McDonald’s Tells Suppliers: Pigs Deserve Better
The McRib sandwich may soon have one less black mark against it. Today, McDonald’s Corporation announced it plans require its U.S. pork suppliers to outline their plans to phase out the use of sow gestation stalls.
The decision, supported by The Humane Society of the United States (HSUS), is big news, since McDonald’s is a major consumer of pork. In addition to their notorious McRib sandwich (offered intermittently these days), many of the chain’s breakfast items contain ham and pork sausage.
Sow gestation stalls are commonplace on factory farms. The pens, typically 2 by 6.5 feet, keep pregnant pigs so tightly contained that they can’t turn around. As of February 2011, Florida, Arizona, Oregon, California and Ohio have banned gestation stalls, and they’re also being phased out in New Zealand and Europe.
“McDonald's believes gestation stalls are not a sustainable production system for the future,” said Dan Gorsky, senior vice president of McDonald’s North America Supply Chain Management, in a statement. “There are alternatives that we think are better for the welfare of sows.”
“McDonald’s wants to see the end of sow confinement in gestation stalls in our supply chain,” he continued. “We are beginning an assessment with our U.S. suppliers to determine how to build on the work already underway to reach that goal. In May, after receiving our suppliers’ plans, we’ll share results from the assessment and our next steps.”
The HSUS has been riding the fast-food chain hard on this issue, filing a legal complaint against pork producer Smithfield Foods late last year, alleging cruel and unusual treatment of the animals used in the McRib patty production.

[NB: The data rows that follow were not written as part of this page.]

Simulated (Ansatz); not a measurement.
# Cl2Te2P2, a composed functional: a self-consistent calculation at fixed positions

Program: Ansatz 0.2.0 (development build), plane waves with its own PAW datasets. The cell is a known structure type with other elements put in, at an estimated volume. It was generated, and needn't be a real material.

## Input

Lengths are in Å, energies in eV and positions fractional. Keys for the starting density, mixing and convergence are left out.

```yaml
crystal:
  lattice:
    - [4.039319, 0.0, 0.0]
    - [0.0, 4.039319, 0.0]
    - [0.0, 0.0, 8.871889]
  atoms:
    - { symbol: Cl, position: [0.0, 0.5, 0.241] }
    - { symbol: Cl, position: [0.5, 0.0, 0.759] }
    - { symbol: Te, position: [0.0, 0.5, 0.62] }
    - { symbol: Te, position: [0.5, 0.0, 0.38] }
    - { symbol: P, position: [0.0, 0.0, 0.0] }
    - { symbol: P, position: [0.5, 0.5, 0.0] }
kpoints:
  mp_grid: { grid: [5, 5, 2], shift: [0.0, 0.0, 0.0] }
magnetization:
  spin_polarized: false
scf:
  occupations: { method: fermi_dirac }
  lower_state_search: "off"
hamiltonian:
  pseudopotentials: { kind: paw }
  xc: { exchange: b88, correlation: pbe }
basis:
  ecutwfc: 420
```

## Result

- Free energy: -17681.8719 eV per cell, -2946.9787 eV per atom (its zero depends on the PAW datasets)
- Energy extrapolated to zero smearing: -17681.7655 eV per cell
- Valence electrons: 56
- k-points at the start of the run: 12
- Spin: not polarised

“The HSUS has been a long-time advocate for ending the use of gestation crates, and McDonald’s announcement is important and promising,” said Wayne Pacelle, The HSUS’ president and CEO. “All animals deserve humane treatment, including farm animals, and it’s just wrong to immobilize animals for their whole lives in crates barely larger than their bodies.”
Not surprisingly, the decision is backed by animal welfare expert Dr. Temple Grandin: “It takes a thorough plan to address the training of animal handlers, proper feeding systems, and the significant financial investment and logistics involved with such a big change. I’m optimistic about this announcement,” she said.